There are two places where caching decisions can be made:
- in VP, I could use dataset name to aid decision to make a VP replica or not.
- in Rucio when deciding to prepend or not xcache to the path. Decisions would be based on filename.
Questions to be answered:
- are there datasets that need not be cached at all ? Yes. ds=panda.um.* always have cache hit rate: 1.
- why are there differences in caching efficiency between sites ?
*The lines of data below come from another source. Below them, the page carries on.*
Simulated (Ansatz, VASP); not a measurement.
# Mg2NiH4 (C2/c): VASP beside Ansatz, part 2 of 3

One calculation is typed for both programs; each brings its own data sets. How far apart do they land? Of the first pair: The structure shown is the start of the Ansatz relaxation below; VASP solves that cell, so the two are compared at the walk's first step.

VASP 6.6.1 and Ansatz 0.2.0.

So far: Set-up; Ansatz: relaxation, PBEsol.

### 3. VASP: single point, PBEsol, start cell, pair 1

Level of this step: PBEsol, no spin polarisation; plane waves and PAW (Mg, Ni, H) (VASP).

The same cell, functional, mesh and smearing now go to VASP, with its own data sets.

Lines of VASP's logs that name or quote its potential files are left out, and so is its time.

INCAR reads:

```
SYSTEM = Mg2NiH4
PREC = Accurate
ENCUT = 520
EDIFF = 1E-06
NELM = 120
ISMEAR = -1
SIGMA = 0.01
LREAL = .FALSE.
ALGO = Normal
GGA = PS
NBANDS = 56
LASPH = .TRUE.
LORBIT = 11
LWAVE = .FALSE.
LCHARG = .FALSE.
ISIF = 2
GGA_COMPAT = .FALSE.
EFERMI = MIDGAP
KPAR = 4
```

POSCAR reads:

- can we optimize VP placements to create more datasets that are more reused ?
-
per file: from xcache g-stream. does not have dataset information.
-
dataset lookups: VP reports which datasets are asked for.
-
find out what are .log.tgz files for. These are almost never accessed twice. These are pmerge jobs. They have two input datasets: one containing log files and other one containing root files. Both datasets and files always start with "panda.um.". Files are accessed only once. Fill factor is 100%.
-
find out when, why, and where from .lib.tgz files are read.
-
make a code that uses Rucio to get file to DS mapping.
- VP has been set to not create Virtual Placement for datasets starting with "panda.um.". Source for pmerge jobs is always scratch disk. All of the VP queues have scratch disk mounted for r/w. That's why even with no VP replica, local pmerge jobs will run in VP queue. As long as scratch disk is local to the VP queue, these should not use xcache and be visible in gStream. Sites mounting remote scratch disk will still see pmerge jobs in xcache.